State v. Mason

MR. COMMISSIONER HORSEY

prepared the opinion for the court.

The defendant, Jack Mason, was convicted of the crime of obtaining money by false pretenses under the provisions of section 8683 of the Revised Codes of 1907, and sentenced to imprisonment in the state penitentiary. From the judgment of conviction and from an order denying his motion for a new trial defendant appeals.

The facts developed by the state at the trial disclose that the defendant appeared at the banking-room of the Daly Bank & Trust Company of Anaconda, Montana, on or about the fifteenth day of January, 1921, and in a conversation with J. R. Harrington, the cashier of said bank, represented himself to be a rancher in the Big Hole Basin, in Beaverhead county, Montana, and stated that he wished to move his family to Anaconda and was desirous of establishing business relations with the bank. Mr. Harrington informed the defendant that. Mr. E. J. Bowman, the president of the bank, was absent from the city, and to call again. Defendant returned on the nineteenth day of January, but found that Mr. Bowman was still absent. He visited the bank again on January 24, and found that Mr. Bowman had returned..
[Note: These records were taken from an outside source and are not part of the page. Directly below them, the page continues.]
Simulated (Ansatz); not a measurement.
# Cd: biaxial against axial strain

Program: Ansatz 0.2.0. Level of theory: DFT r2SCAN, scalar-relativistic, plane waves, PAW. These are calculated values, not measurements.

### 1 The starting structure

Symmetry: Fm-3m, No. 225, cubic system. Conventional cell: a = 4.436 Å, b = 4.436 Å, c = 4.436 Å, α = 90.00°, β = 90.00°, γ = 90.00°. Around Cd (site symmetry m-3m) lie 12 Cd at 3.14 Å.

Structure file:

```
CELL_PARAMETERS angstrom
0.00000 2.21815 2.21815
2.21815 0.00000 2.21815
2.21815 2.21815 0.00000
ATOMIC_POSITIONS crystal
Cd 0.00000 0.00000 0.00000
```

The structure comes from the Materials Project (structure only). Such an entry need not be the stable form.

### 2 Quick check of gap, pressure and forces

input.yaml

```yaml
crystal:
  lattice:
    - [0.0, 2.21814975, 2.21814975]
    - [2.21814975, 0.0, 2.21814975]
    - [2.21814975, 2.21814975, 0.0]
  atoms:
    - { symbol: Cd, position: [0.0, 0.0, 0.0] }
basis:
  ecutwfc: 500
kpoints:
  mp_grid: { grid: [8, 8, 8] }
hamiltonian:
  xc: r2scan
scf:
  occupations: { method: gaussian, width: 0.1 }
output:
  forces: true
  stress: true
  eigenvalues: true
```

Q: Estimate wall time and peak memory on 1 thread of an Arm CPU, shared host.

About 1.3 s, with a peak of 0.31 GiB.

Defendant at that time stated to Mr. Bowman that he owned and operated a ranch in the Big Hole country; that he had *187about 1,500 head of cattle on his ranch; that he had been doing his banking business with Tegen Bros, of Bútte and owed them about $6,000; that he had some accounts he could not pay; that he could borrow no more money; and started to tell Mr. Bowman about his property, when interrupted by Mr. Bowman with the request that the information be given to Mr. Harrington, the cashier, who would fill out the printed form of property statement used by the bank, and stated' that the bank could then decide whether or not it would make the loan. The information given by the defendant was incorporated in a property statement by Mr. Harrington. Among other assets given by the defendant and noted in the statement were 3,480 acres of land, over 1,500 head of livestock, and about 2,500 tons of hay. Mr. Bowman discussed the various items in the statement with Mr. Mason, and particularly the item of 206 head of beef cattle, which cattle defendant stated he had sold, or contracted to sell, delivery to be made in about sixty days, and from the proceeds of which sale he would satisfy the loan he desired the bank to make. Some further conversation was had as to the weight of these animals and the price to be paid by the buyer. Mr. Bowman went over the statement with Mr. Mason and questioned him in regard to the facts set forth therein. The statement, however, through an oversight, was not signed by the defendant until January 27.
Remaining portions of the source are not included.